Every company would agree that customer experience lies at the heart of their organisation. However, what should be going hand in hand with this, is your employee experience. Employee experience is far too critical to overlook and most business leaders would agree on this. In fact, Deloitte reports that 80% of executives place employee experience of high importance. However, in an ever-changing world with competing priorities, it is often neglected. Here is a reminder of why investing in employee experience should be top of your agenda:
Retention has a serious financial impact on organisations. In fact Oxford Economicsreported that it costs an average of £30,000 to replace an employee and an average of 28 weeks to onboard a new employee. There are also other indirect costs such as a lost client relationships and institutional knowledge.
Author Jacob Morgan in The Employee Experience Advantage, states that organisations leading in employee experience have 40% less employee turnover than their competitors. IBM found that nearly half of employees intended to leave their companies due to poor employee experience. Furthermore, the American Psychological Association found that very few employees would leave their jobs if they felt their company was invested in employee experience.
The relationship between employee experience and retention rates is no surprise. It is because of findings like this, that 96% of talent leaders have placed improving employee experience top of their agenda, as a means of retaining talent and growing their bottom line, according to a LinkedIn survey. A good employee experience will enhance the power of your brand to attract and retain talent.
Your employee experience directly impacts your customer experience. In fact, IBM found that organisations that score in the top 25% on employee experience report double the return on sales compared to organisations in the bottom quartile. Additionally, according to Blake Morgan, companies who experience above average customer experience, have reported that 79% of their workforce are highly engaged in their jobs. MIT research also states that organisations in the top quartile in employee experience, have double the customer loyalty than those in the bottom quartile. Moreover, Accenture reported that companies with highly engaged employees are 21% more profitable than those with poor engagement.
The better your employee experience the better your customer experience. Organisations must spare no expense at creating a company culture of treating their employees well, just as they would with their customers. A specific example is placing the importance of your employees being heard, just as high as your customers being heard. In our recent research study, we discovered that, unsurprisingly, managers do not always feel comfortable about sharing their fears and struggles with HR. Getting honest feedback, without fear of being reprimanded, is a common problem for all employees. Building trust, ensuring anonymity, organising leader lunches whereby employees give constructive feedback in groups and sharing the feedback to the rest of the company, are all ways to ensure your employees feel heard and respected. Again, this will relate back to your company performance. In fact, SalesForce reports that “when an employee feels heard, that they are 4.6 times more likely to feel empowered to perform the best of their abilities.”

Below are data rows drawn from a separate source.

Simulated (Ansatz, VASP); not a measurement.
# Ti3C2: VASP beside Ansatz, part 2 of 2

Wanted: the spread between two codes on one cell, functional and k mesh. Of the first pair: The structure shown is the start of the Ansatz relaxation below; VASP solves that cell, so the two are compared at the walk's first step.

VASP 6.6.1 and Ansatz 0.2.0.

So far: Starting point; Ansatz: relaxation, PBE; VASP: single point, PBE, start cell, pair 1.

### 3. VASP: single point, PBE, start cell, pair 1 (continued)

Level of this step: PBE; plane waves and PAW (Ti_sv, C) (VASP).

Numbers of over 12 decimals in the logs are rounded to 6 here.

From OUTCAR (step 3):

The connection between employee experience and company innovation cannot be denied. Forrester’s research states that 69% of creative firms were winners of “best place to work” awards. Harvard Business Review also found that companies who heavily invest in employee experience, are included in the Fast Company’s Most Innovative Companies list, 28 times more than those who do not. Additionally, leaders in employee experience appear 2.1 times more often on Forbes’ list of the World’s Most Innovative Companies.
It therefore comes as no surprise that innovative and well-established companies such as IBM, AirBnB and Cisco, collect employee ideas through collaborative initiatives such as hackathons, in order to spark creativity amongst their employees. Designing an employee experience whereby creativity and feedback from your employees is encouraged, is a powerful driver for business performance.
Last but by no means least is the substantial impact employee experience has on workforce engagement and productivity. According to Gallup, 85% of employees are not engaged at work, despite the fact that organisations spend millions on employee engagement. In fact Gallup also report that this costs companies worldwide, approximately, a staggering $7 trillion in loss of productivity. So why aren’t companies seeing a return on their investment? This is because investment goes towards programs that focus on the short term such as benefits programs, casual Fridays and a fully stocked kitchen at the office. In order to solve a long-term problem, you need sustainable solutions.
A paycheck alone is no longer sufficient to keep employees happy and engaged. Recent research from PwC’s Human Capital Report and Mercer’s Global Talent Trend study,reports that employees want a sense of purpose, career development, a flexible working environment and a commitment to their wellbeing. Digital coaching is one abiding solution that addresses all of these issues. It is both an effective career development solution and a tool to maintain employee wellbeing. Furthermore, the coaching element offers employees the chance to go inwards and discover what is truly important to them, achieving a sense of purpose, whilst the digital element offers employees flexibility.
If organisations invest in such solutions, they will see stronger company performance. Temkin Group even reported that organisations with stronger financial performance have a considerably more engaged workforce.